If you had a chance for a "Do-Over"????

not to be too depressing, i would have spent more time with my dad.

I would have with mine as well.
We really never talked much before he passed away in 1989, but since then, I've often thought of things I'd like to know about him, or talk to him about.
 
What an interesting thread. I have a few big ones of my own. I wish I hadn't dated my college boyfriend for so long--I spent all my time with him and he was a total jerk and I KNEW it. What was I thinking? I could've had more friends/boyfriends and much more fun.

I also wish that DH and I had been more frugal in grad school and not taken out so many student loans. It's what everyone else did, but looking back it would've been better to live very cheaply then so we could enjoy our lives more now.

Amy
 
and I am going to address each of the posts.








Nan - Gosh - PreMed - that's impressive. I am so sorry to hear that the passing of your Mom changed your path at that time. Do you have any desire now to pick up where you left off?






Thanks my Cathe friends - life is a bit difficult now and this my post is a question I have been asking myself. Thanks for sharing.

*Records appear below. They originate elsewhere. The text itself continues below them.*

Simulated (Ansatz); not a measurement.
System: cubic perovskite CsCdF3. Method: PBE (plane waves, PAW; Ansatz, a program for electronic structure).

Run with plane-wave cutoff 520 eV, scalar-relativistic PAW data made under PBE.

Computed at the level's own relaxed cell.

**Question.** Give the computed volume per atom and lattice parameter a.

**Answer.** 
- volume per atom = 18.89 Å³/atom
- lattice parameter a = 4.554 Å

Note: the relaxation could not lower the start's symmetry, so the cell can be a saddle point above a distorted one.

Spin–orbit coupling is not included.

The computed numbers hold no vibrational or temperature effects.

I've thought about it, but I really wanted to be a nuerosurgeon, and thought of 10 years in school now just doesn't appeal to me. Although, I could be 10 yrs older w/out be a Dr or 10 years older and BE a Dr. Either way, I'd be 10 yrs older. The schooling just doesn't appeal to me at the moment. Plus we don't have the money for it. We can pay the bills on DH's salary, but that would be it. I finally finished paying off my 1st round of student loans this earlier this year, and I really don't want anymore. I think if I were to go back to school, I'd go for mortuarary sciences. Being a mortician would be a way cool, fun job. I've seriously considered that. If I had the funds, I would totally go. I'm only 30 so I have time. In a few years, when I can get some funds saved up and DS is a little older, I may do it. Then when they have parents come in for career day when he's in highschool, I can be the Undertaker! woo-hoo!


Nan
 
I would have hooked up with that guy in college when I was being faithful to my jerk of a boyfriend

I would have majored in Marketing instead of being swayed to accounting by the jerk of a boyfriend.

I guess in hindsight I would have never hooked up to begin with with that jerk of a boyfriend...oh and I wouldn't have created debt like I did for myself.
 
Yeah, maybe I should have let go of the old boyfriend who took up so much of my time in high school, or put more into studying and getting into a better school and getting my degree earlier, in a more lucrative field or something I would have been more passionate about. But, if I had, so much of my life that I like NOW wouldn't have come about: DH, the friends I've made from my various jobs and moves, etc. So, those things from way back when, those "mistakes" I wouldn't change.

The things that I WOULD "do over" are:

I'd have taken my dog Gilda to the vet earlier, and maybe saved her from having to be put down for kidney failure.

I'd have done everything in my power to convince my friends to buy the house next door that they were looking at instead of buying a house that ended up being the site of a random robbery that cost them their lives.

And, I wouldn't have taken the job that I got three months ago.
 
I am a SAHM to my 3.5 year old. If I could do it over again, I would have taken a leave of absence from my f/t time jpb after my maternity leave was up to stay home for my son for a little while longer and then I would have put him into daycare and gone back to work. I love my son and am thankful we've been able to afford for me to be home but I am really not cut out for the SAHM thing TBH. I think DH and I were making enough money combined to make the cost of daycare a worthwhile investment. When I was holding that little precious baby in my arms at the time though, I couldn't bare the thought of handing him over to strangers all day long. It's such a double-edged sword!!!! We are considering having another child soon so I have alot to think about. I don't want any regrets.....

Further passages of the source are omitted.